Future of Travel Retail: Bridging the experiential gap in travel retailing

Future of Travel Retail: Bridging the experiential gap in travel retailing

Travelport chief marketing officer Jen Catto addressed this week’s event in Dubai

An ‘experiential gap’ between how much people enjoy travelling versus the booking of it has revealed how far the sector is behind other areas of online retailing.

A consumer survey for Travelport found that while people would give up many other aspects of life to travel and 64% say they love to travel only 26% love booking it.

Travelport’s Future of Travel Retailing conference in Dubai this week was told by chief marketing officer Jen Catto that it is time travel retail “felt like the internet”.

“Travel retail is an emotional experience because travel is an emotional experience,” Catto said. 

“Travel does not begin the moment you get on a plane, it starts at the moment you decide where to go and that begins with having to book. 

“At Travelport, we are driven by our mission to deliver modern retail capabilities…enabling our customers to sell travel better, faster and with more innovation.”

Catto cited how electric car manufacturer Tesla has turned vehicle retailing on its head by having showrooms rather than sales-driven dealerships enabling customers to buy online.

And in the banking sector, disruptors like Revolut forced the hand of traditional banks which created Zelle taking a lot of the pain and hidden fees away from customers, she said.

“We really need to innovate together. If banking can do it, surely we can,” Catto told an audience of around 100 of Travelport’s top industry partners.

She added: “The thing about good digital experiences is they just work. How do we get travel retailing to work just like the internet in the way consumers expect it to?”

As well as rolling out its next-gen travel retail tech platform Travelport+, the Global Distribution System and technology developer intends to help agents tailor their offers to their customers’ needs using data collected about them.

Travelport+ will assist with this using Artificial Intelligence and what is known about the customer instead of the “old model” of throwing as much data in front of agents as possible and expecting them to use their expertise to filter it. 

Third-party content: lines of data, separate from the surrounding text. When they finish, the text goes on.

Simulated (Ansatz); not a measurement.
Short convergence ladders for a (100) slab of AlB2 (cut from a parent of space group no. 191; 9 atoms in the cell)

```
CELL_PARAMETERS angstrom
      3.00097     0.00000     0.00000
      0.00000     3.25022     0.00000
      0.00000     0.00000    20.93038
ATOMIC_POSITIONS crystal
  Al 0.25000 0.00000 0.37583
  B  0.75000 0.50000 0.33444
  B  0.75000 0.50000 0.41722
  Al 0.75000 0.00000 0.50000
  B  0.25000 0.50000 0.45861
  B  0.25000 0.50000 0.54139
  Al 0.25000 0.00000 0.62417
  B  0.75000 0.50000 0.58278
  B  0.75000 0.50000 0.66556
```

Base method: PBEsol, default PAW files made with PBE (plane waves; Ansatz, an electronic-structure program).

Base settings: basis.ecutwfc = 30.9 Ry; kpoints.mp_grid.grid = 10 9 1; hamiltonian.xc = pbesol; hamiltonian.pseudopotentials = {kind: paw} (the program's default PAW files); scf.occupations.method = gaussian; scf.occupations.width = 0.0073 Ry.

Catto said Travelport plans to modernise travel’s outdated processes. She picked PNRs – Passenger Name Record database entries – as an example. “Is there anything more antiquated than pushing files round the internet that only one source can work on at any one time?” she said. 

“We plan to reinvent PNRs to help manage change must faster and to allow multiple parties to manage a change at the same time and distribute travel data closer to the end consumer making processes faster and cheaper and to enable a modern user experience.

“This is not eliminating competition, but it’s competing where it matters most - actually listening to the end traveller. Retailers should be curating and optimising for their needs, not just on price, and then compete on what matters most – their customers’ satisfaction.”